West Virginia University physicists have made a breakthrough on an age-old
limitation of the first law of thermodynamics.
Paul Cassak, professor and associate director of the Center for KINETIC
Plasma Physics, and graduate research assistant Hasan Barbhuiya, both in the
Department of Physics and Astronomy, are studying how energy gets converted
in superheated plasmas in space.
Their findings, published in Physical Review Letters, will revamp
scientists' understanding of how plasmas in space and laboratories get
heated up, and may have a wide variety of further applications across
physics and other sciences.
The first law of thermodynamics states that energy can neither be created
nor destroyed, but it can be converted into different forms.

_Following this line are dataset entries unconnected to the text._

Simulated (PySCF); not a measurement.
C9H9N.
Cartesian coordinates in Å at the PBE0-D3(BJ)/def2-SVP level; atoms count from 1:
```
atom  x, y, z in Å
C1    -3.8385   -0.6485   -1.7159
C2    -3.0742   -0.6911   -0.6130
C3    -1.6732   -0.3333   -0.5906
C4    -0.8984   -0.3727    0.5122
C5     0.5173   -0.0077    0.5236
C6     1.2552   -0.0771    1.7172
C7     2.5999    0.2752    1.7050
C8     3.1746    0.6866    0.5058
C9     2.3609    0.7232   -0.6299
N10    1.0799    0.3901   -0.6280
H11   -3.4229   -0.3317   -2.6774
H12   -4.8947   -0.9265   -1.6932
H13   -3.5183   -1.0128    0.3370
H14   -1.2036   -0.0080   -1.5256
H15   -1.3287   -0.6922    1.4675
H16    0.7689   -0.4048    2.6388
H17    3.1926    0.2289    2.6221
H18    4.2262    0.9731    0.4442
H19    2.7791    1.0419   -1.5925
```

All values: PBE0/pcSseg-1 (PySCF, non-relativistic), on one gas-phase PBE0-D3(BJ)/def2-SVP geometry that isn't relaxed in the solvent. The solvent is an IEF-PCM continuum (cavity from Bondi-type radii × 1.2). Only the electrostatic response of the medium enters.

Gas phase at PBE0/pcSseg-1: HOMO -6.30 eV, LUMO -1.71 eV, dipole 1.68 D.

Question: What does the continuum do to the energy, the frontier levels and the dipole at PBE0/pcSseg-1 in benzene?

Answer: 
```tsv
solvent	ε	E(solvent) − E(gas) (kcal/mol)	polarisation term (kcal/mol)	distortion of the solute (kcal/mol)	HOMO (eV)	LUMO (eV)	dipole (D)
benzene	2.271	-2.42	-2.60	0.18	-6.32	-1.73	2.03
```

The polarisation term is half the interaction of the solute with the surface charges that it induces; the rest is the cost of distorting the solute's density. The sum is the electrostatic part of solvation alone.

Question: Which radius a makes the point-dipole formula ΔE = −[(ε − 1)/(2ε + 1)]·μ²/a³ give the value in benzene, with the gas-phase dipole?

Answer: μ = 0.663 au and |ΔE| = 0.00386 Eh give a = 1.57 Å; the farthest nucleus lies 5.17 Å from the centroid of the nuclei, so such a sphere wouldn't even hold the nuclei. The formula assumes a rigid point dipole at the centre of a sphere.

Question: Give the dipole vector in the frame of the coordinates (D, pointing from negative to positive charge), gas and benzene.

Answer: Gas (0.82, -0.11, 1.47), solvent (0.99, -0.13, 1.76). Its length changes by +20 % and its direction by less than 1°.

"Suppose you heat up a balloon," Cassak said. "The first law of
thermodynamics tells you how much the balloon expands and how much hotter
the gas inside the balloon gets. The key is that the total amount of energy
causing the balloon to expand and the gas to get hotter is the same as the
amount of heat you put into the balloon. The first law has been used to
describe many things—including how refrigerators and car engines work. It's
one of the pillars of physics."
Developed in the 1850s, the first law of thermodynamics is only valid for
systems in which a temperature can be properly defined, a state known as
equilibrium. As an example, when combined, a cup of cold water and a cup of
hot water will eventually reach a warm temperature between them. This warm
temperature is the equilibrium. However, when the hot and cold water have
not yet reached that endpoint, the water is out of equilibrium.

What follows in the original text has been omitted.